Many participants appreciated the potential tensions that disparities within criteria-setting practices can give rise to. For instance, peer review has long been seen as a key mechanism for building trust in scholarship and for upholding standards. While questionable or even “predatory” publishing practices are not as common in academic book publishing as compared to journals, ensuring high standards continues to be a top priority. Publishers sometimes struggle to balance peer-review requirements with a recognition that these reviews come in many forms and flavors, many of which can be said to equally support high-quality scholarly publishing. However, this discrepancy is a challenge that DOAB is taking on, via the Peer Review Information Service for Monographs (PRISM). PRISM is a service that aims to build transparency around peer review practices by enabling publishers to describe what kind of review has been performed for a particular book or book series (for example, open, single or double blind, or post-publication review). The service has been designed to acknowledge the many varieties of peer review that in turn reflect the rich diversity of subject-specific practices and research cultures around the world.
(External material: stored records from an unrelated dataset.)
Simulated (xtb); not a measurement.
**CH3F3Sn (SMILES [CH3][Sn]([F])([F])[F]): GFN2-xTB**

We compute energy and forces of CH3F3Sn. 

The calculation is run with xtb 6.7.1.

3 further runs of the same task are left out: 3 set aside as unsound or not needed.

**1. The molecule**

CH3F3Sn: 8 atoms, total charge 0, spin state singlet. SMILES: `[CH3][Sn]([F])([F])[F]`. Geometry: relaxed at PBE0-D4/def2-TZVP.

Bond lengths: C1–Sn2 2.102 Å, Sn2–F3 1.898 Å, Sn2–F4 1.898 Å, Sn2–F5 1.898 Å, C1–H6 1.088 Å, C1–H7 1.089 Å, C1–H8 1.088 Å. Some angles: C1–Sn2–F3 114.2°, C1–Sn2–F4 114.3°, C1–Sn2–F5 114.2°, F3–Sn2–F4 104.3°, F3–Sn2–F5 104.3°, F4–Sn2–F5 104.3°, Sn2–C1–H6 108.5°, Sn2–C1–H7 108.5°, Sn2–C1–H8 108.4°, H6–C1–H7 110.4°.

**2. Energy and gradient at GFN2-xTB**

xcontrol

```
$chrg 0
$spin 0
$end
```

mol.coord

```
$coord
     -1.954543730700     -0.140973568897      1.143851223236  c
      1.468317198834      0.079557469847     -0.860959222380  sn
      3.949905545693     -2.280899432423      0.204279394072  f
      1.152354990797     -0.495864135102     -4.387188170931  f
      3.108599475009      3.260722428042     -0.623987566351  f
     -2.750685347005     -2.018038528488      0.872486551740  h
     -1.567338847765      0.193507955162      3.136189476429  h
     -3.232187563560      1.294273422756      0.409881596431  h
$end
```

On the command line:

In addition to the many practical aspects of evaluation, the workshop encouraged a conversation about how criteria setting within the higher education systems more widely informs discussions about diversity, equity, and inclusion. Participants agreed that it is vitally important that those involved in developing and deploying criteria recognize this wider context before criteria are uncritically put to work.
Contributors pointed out that the assumption that criteria are essential can sometimes stifle reflection about these criteria, such as how they are being driven, by whom, why, and with what effects. What happens, for example, when criteria are imposed or (reluctantly) adopted broadly in a particular community to the exclusion of many authors and publishers? Participants noted that this has happened in certain Global South contexts. In addition, criteria are often developed in the Global North and were originally designed to support the work of commercial publishing. The heritage of certain criteria can then mean they exclude particular cultural and contextual nuances.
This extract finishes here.